"America" is left entirely to one side, partly becasue it's mostly set in Canada and also because society is never really the issue for Leonard. Not so for lots of other crime writers, and Donna Leon is one of them. I just finished Uniform Justice (2003), which is both gripping and sad. "Italy" is absolutely at the center, and particularly the Italy of profoundly and apparently hopelessly bought-off government.
We find passages like this:
Brunetti thought of Parliament in the way most Italians thought of their mothers-in-law. Not due the loyalties created by ties of blood, a mother-in-law still demanded obedience and reverence while never behaving in a manner that would merit either. This alien presence, imposed upon a person's life by sheerest chance, made ever-increasing demands in return for the vain promise of domestic harmony. Resistance was futile, for opposition inevitably led to repercussions too devious to be foreseen.The government is not there to help, develop, and support, but to skim and control. This fact about Italian government becomes a fact about the psychology of all the actors in the story. The mystery is about a particular act of corruption, but corruption itself, at the heart of Italian public life, chews away at everyone's soul.

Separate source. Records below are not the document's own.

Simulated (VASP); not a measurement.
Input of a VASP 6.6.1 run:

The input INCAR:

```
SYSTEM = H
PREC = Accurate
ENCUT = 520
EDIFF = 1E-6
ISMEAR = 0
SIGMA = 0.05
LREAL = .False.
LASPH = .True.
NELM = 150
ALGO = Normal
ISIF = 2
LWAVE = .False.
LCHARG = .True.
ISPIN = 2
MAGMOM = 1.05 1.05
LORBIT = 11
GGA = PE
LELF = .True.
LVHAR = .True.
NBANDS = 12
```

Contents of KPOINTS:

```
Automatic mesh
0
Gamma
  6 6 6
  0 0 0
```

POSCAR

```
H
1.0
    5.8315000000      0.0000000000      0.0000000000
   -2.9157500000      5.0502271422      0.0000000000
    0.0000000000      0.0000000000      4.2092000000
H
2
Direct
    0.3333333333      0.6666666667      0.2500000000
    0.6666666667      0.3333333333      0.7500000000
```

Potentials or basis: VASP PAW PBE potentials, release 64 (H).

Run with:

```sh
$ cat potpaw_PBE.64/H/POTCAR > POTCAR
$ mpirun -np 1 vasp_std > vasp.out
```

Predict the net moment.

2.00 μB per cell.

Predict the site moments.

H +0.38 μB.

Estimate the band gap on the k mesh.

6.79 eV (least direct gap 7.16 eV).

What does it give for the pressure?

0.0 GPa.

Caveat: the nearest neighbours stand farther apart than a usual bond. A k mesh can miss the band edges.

In the end we do know "what happened" but we also see that no one can or will do anything about it. This is a more or less unacceptable attitude in the U.S. But what if we are just repressing it here? What if Americans actually feel the same way deep down - that the country has become essentially corrupt, and there is nothing to be done? Public figures, even the more pissed off among them, aren't there yet, but they are always behind. For anyone who is already there, better to read Leon than Leonard.